Operators can't keep users locked in any more. They must embrace IP or embrace their destruction
Written by Leader , Contributor

In medieval times, walled gardens were all the rage. They offered protection and warmth, and nurture for precious plants away from the tough conditions outside.

Walled gardens are also very popular -- at least, very common -- in today's mobile market. By restricting customer access to servers, mobile operators profit from expensive voice calls, text and multimedia messages and Web access.

But if you confine yourself behind closed walls you can't see what's happening outside. Today, the mobile walled gardens stand in peril. Soon they will have gone, taking the less hardy operators with them.

IP changes everything. That's been known by the few for a long time, by most of us for a while. The mobile operators, though, still want to pretend otherwise. It's easy to see why. VoIP means an end to plump mobile voice tariffs. Next to web-based email, text messages look like a rip-off. Being able to upload photos to Flickr means not paying 50p to send a single multimedia message. That's an unpleasant truth if you're used to collecting that 50p.
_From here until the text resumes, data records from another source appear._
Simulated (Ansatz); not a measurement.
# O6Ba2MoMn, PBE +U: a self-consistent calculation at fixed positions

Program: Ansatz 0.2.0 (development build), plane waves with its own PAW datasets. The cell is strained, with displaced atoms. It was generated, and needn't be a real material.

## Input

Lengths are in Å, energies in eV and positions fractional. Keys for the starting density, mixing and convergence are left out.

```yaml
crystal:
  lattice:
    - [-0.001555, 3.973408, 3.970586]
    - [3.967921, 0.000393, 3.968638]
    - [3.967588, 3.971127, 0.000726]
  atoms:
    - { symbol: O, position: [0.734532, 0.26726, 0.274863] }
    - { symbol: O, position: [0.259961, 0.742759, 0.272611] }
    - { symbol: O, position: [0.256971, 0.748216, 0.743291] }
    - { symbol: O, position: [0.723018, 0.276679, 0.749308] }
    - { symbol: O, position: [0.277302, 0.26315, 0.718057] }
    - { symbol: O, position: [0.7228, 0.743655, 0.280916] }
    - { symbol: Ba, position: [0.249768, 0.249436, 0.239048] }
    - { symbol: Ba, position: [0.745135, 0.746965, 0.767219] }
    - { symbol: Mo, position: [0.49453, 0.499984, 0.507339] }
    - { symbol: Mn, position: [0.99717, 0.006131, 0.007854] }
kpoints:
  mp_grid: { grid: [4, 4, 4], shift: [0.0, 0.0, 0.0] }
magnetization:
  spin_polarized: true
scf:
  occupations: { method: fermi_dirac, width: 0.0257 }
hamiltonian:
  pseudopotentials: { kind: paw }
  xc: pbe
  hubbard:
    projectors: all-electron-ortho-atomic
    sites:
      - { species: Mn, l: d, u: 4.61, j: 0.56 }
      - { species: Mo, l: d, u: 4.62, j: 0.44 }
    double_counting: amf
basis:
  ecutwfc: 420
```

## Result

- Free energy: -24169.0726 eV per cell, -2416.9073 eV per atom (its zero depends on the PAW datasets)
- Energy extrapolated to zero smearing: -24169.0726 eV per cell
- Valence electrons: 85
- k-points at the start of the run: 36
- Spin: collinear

So unpleasant, in fact, that many operators still have their fingers in their ears and their heads in the sand - which is no mean feat. Google is actually being lobbied by mobile firms who are unhappy that their customers are using Google Mobile Maps. A better approach is to compete on quality, by building a better search product than Google. If that's beyond them, then they should simply charge for network access and be delighted that Google is providing such great services for their customer base. Pretending it's not happening, that you can stop it or it's going away just means a braver operator will take your users away.

That's started. Earlier this month, we saw that 3 is taking the brave step of offering a flat-rate mobile broadband package, which includes free access to Skype. Although we don't know how much it will cost, 3 still deserves plaudits for recognising that it can't keep these services out and that it can still make a business from providing things that its customers want.

IT professionals and business people need to protect themselves from this. Talk to your mobile provider. Find out where they'll be in a year's time. If they're still planning on hiding behind their garden wall, then you need to get out before you get hit by the flying masonry. Let them get buried beneath the rubble: there are fresher pastures in the open air.